I developing a chromatography method to quantitative analysis, since the sum of the area or peak is invariable in a certain concertration, then the single peak is more fit for quantitative analysis?

could i try to find a suitable mobile phase composition to make the resolution of two isomers is nearly zero, or may be explained as the retention times are equalin, so a single peak will be seen in chromatography, then can i quantitative determine the concentration of metal A through measuring the peak area or height of chelate A-L?

it puzzled me for a long time, please give me some advise,ok?

You have to analyze a compound which equilibrates between two isomers under your handling/chromatography conditions and you are looking for a standard of this material which does not do this? You can not have the same material with different characteristics.
Or are you looking for an internal standard which is close to your analyte? Then keep looking. To introduce lability into your analysis via an internal standard is the last thing you want to do. I see only one real other possibility: You find conditions under which there is no interconversion of isomers. (If you are only dealing with highly pure substances you may get away with allowing isomerization,..... but hard to accept for an old chemist)

to HW Mueller: thanks!


i hope to get more valuble advice from this forum!

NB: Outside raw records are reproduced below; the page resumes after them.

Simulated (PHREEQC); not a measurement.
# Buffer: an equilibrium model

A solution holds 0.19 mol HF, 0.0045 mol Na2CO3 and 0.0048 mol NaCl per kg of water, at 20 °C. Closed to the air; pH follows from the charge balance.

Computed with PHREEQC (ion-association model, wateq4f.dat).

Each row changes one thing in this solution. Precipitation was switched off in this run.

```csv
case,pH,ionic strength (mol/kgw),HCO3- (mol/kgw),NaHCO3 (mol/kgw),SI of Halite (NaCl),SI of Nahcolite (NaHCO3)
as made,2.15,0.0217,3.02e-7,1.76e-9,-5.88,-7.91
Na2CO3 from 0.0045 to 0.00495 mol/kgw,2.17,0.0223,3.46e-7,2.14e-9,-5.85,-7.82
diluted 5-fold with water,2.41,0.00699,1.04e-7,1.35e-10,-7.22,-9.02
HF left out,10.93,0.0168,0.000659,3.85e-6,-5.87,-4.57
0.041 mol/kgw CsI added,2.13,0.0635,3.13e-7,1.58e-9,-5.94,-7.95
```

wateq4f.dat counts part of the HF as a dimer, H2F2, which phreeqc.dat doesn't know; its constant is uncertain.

Hm...very confusing, this is editing? A completely new question? Also I don´t remember in detail what the other question was. Nobody will know why I gave the above answer. I have no inclination to play this any further.

hope to receive other valuble suggestion!

You cannot assume that the UV response is the same for the two isomers. You would need to make calibration lines for both, then add together the calibrated amounts, not the raw peak areas.
Mark Tracy
Senior Chemist
Dionex Corp.

my understanding:
1) try other L's to see if you can obtain just one isomer ?
2) if 1) failed, try to see if you can standardize the method so well that the ratio of the two isomers is contant and you can do quantification based on either isomer;
3) if 2) failed, try to prove the sum of the two peaks can be used for the quantification such as robustness test: test under variety of conditions;
4) if not 3), find a correction factor for one of the isomers and do the sum.
Good luck.
Excel

thanks a lot to all of u for giving good advice!